Search code examples
database-designcassandrainstagram

Finding the best db design for design Instagram problem


I was reading the post given in link: https://www.educative.io/courses/grokking-the-system-design-interview/m2yDVZnQ8lG. I am having alot of difficulty in understanding the section Database Schema:

https://www.educative.io/courses/grokking-the-system-design-interview/m2yDVZnQ8lG#div-stylecolorblack-background-colore2f4c7-border-radius5px-padding5px6-database-schema

Now, this section recomends to store metadata for photos in a nosql store like cassandra.

The questions are:

  • With reference to the line as below, what exactly does it mean by that storing the list in different columns?

For the ‘UserPhoto’ table, the ‘key’ would be ‘UserID’, and the ‘value’ would be the list of ‘PhotoIDs’ the user owns, stored in different columns.

  • While it recommends, using a nosql store, how exactly will this be useful over a rdbms?

Solution

  • ... what exactly does it mean by that storing the list in different columns?

    I assume the table schema would look something like:

    CREATE TABLE user_photos
      userid text,
      photoid int,
      photopath varchar,
      ...
      PRIMARY KEY (userid, photoid)
    )
    

    The PRIMARY KEY for the table has the partition key as userid and photoid as a clustering column. It means that each record (identified by userid) in the table will have multiple "rows" of photoid (clustering column) since each user can have multiple photos.

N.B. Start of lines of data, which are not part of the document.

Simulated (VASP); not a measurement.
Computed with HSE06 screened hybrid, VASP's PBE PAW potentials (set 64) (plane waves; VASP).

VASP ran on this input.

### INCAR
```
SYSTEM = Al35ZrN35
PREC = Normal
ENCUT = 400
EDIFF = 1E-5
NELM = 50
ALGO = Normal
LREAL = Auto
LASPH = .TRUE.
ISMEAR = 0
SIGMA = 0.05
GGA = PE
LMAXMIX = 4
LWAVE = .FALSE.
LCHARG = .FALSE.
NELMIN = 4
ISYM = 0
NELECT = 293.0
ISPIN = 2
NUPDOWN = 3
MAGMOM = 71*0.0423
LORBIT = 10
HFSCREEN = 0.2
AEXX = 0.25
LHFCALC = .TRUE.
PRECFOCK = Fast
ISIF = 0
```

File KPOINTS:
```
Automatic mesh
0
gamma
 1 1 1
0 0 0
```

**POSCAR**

    Cassandra is referred to as a wide-column store because data is stored in "wide columns" meaning columns are repeated one or more times as required. To illustrate using the example above, below is a representation of how a record is stored on disk:

    +----------+-----------+-----------+-----+-----------+
    | PK       | Column 1  | Column 2  | ... | Column n  |
    +----------+-----------+-----------+-----+-----------+
    | userid = | photoid = | photoid = | ... | photoid = |
    | 'abc123' | 56789012  | 78901234  | ... | 90123456  |
    +----------+-----------+-----------+-----+-----------+
    

    Each record can have one column, or a hundred columns. It depends on how many photos a user has. It isn't a fixed number of columns like traditional RDBMS tables.

    While it recommends, using a nosql store, how exactly will this be useful over a rdbms?

    A lot of use cases for NoSQL databases can't be modelled in the traditional two-dimensional RDBMS tables (columns running along the top, rows running down the page).

    Like the above example shows, Cassandra supports both the traditional 2D tables but also multi-dimensional tables.

    But more importantly, RDBMS cannot achieve scale in the same way that databases like Cassandra does. You can have hundreds or a thousand nodes in a Cassandra cluster and you can have nodes distributed across the globe. There are lots of features and attributes in NoSQL DBs and Cassandra that cannot be achieved with RDBMS. Cheers!